The trainer Karen Pryor recommends schedule-feeding, and in her book Click! is adamant about keeping every area scrupulously clean and free of leftover cat food or coated plates–this excites the digestive system all day. She recommends keeping food around for only half an hour and feeding twice a day–and that leaves room for clicker training with an item of your choice. I’ve admired this approach for ages.
Now I’m trying to schedule-feed and my human nature says “well, I’m too tired to pick the food up that they didn’t eat after half an hour, I’ll let it go for an hour.”
“Oops, it’s nine-thirty and I haven’t picked it up yet..”
“They’re looking at me and meowing for dry food, let me pick up this wet food and set down some dry.” (I set down using a 1/3 cup scoop for each cat, but they move around.)

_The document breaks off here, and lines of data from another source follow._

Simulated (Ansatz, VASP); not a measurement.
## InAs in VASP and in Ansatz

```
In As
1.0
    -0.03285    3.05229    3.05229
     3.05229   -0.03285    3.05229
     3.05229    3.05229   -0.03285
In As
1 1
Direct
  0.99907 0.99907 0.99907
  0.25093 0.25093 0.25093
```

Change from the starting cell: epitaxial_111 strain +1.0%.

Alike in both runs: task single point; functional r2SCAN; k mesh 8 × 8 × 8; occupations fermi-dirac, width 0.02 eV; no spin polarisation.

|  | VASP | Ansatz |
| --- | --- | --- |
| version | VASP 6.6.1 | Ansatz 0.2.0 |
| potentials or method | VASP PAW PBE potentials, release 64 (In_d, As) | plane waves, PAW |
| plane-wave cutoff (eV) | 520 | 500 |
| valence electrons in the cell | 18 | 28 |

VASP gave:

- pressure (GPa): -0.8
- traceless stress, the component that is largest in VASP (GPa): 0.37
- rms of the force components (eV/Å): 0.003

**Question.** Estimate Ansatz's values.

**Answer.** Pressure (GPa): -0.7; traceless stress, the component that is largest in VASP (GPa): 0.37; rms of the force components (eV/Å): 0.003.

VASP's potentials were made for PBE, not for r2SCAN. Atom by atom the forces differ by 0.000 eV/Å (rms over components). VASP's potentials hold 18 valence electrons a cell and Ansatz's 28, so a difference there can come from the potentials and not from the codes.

My human nature also says, “Wave is meowing at 4am. I just need to get him to shut up. Let me give him some food” and
“I’m in too much of a rush to clear and clean the plates in the morning.”
So much for human nature! I think this is one of those times where “I’m trying” means “I’m mentally stressing about this issue while doing everything just the same”! Tune in for updates on 1) schedule feeding and 2) wet food feeding. If I get crazy one day we may go back to raw food, which I used with new adoptees in 2015.